The biggest underlying running joke in Edge of Tomorrow, director Doug Liman’s sci-fi flick, is that it should probably be roughly 400 times longer than its relatively economical 113-minute running time. I busted up laughing every time Tom Cruise told Emily Blunt something like “We’ve never gotten this far before,” or “Every time you start the helicopter you wind up dead before you can really get airborne” or something tellingly indicative of how fucked up it is to die, over and over again, forced to relive the worst day of your life ad infinitum.
By now, you probably know that Edge of Tomorrow is a sort of sci-fi Groundhog Day. It’s the present, or the future, or something—early BBC footage in the film shows Hillary Clinton conferring importantly with dudes, so let’s assume she won the 2016 presidential election—and mankind’s been battling terrifying alien creatures called Mimics for five years. The decimation of Europe has forced the world’s nations and band together for survival. Cruise and Blunt co-star as a wimpy military publicist with a major’s rank and a Lora Croft-cum-Bubblegum Crash icon, respectively.

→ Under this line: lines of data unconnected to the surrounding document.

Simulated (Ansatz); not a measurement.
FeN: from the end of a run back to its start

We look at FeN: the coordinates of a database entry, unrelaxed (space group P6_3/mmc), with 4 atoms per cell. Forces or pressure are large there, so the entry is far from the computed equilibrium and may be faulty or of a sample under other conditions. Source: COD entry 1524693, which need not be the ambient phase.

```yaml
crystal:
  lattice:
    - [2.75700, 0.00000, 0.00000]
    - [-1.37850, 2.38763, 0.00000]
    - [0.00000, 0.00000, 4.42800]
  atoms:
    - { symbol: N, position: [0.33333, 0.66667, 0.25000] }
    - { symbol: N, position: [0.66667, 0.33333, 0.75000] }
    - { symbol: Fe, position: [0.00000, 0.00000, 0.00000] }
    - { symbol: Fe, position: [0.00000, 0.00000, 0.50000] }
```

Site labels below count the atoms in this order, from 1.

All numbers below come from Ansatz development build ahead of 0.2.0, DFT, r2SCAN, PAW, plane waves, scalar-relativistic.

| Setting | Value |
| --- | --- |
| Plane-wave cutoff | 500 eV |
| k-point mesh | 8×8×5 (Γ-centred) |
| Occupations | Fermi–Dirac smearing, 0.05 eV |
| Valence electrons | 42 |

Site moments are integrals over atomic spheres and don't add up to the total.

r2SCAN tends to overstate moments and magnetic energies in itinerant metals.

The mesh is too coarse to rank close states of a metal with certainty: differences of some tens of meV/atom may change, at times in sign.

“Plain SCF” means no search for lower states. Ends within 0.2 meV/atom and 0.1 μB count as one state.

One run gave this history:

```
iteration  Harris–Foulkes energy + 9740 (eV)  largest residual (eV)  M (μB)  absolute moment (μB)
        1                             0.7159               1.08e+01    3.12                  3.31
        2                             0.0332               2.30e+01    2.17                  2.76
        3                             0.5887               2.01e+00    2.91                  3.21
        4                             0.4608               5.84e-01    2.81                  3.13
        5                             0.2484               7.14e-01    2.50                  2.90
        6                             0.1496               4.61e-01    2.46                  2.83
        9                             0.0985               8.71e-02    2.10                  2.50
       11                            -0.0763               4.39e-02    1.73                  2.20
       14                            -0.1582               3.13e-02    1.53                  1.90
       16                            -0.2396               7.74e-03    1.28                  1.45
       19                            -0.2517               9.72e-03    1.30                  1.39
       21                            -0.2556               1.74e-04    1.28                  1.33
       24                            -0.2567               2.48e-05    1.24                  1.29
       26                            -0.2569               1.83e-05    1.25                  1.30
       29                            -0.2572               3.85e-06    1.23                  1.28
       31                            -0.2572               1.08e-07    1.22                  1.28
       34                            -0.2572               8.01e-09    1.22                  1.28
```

Cruise’s Maj. William Cage is thrust into a climactic battle with a bunch of fuck-up grunts and, as roundly predicted by everyone, dies pretty much immediately. Trouble is, he wakes up again, with a start, at the beginning of the same day, to the unflappable malarkey of Master Sergeant Farrell—Bill Paxton, having more fun than anyone should be allowed to in a movie about demonic aliens, a la Brad Pitt in Inglorious Basterds—only to be strapped into an armored exoskeleton (again), loaded onto a deploying plane (again), and hurled into the maw of a battle against aliens that register as a cross between massive, land-based squids, the T-2000, and the Sentinels from X-Men: Days of Future Past. As with any video game worth its salt, Cage dies and dies and dies his way, ever closer to figuring out how to vanquish these interplanetary foes and how to save the world with the help of Blunt’s steely Sergeant Rita Vrataski, who’d previously lived through the same temporary grind Cage now finds himself mired in, and mired in, and mired in.
Countless reviewers have drawn a connection between Edge and video games, noting that Cage’s continuing uptick in confidence and experience mirrors that of a Legend of Zelda or Sonic the Hedgehog player over time. I’m certainly in agreement, but relished what might be a sort of creeping, anti-YOLO nonchalance about death and dying, as Cage—while dedicated to the cause of exterminating the mimic race—grows accustomed to and comfortable within the surrealism of his circumstance. There’s dark humor in the idea that Cage eventually knows everything that’s going to happen that day, every word that will be said, every stray happenstance, and it’s fun to amuse yourself with the idea that maybe once or twice or 20 times while en route to the finale I won’t spoil for you, Cage blew off the war for a less perilous corner of Europe to indulge in coke and hookers or treat himself to a latte or a colonic because, well, why not? One might also connect this theme to the lack of variability of most day-to-day life, where while events may differ, the reactions of the people we see and work with every day are predictable, expected, pat.
Edge of Tomorrow isn’t going to any win awards for acting, direction, art direction, or originality; most aspects of this movie felt ripped off from movies I’ve seen and trailers for movies I didn’t. Cruise has made better movies this century—the Mission: Impossible sequels, Tropic Thunder, plus Jack Reacher—yet everything felt fresh, light on its feet, and self-aware in the best possible way without verging into self-parody or mania. The only way this thing could be ruined: if they succumbed to a sequel.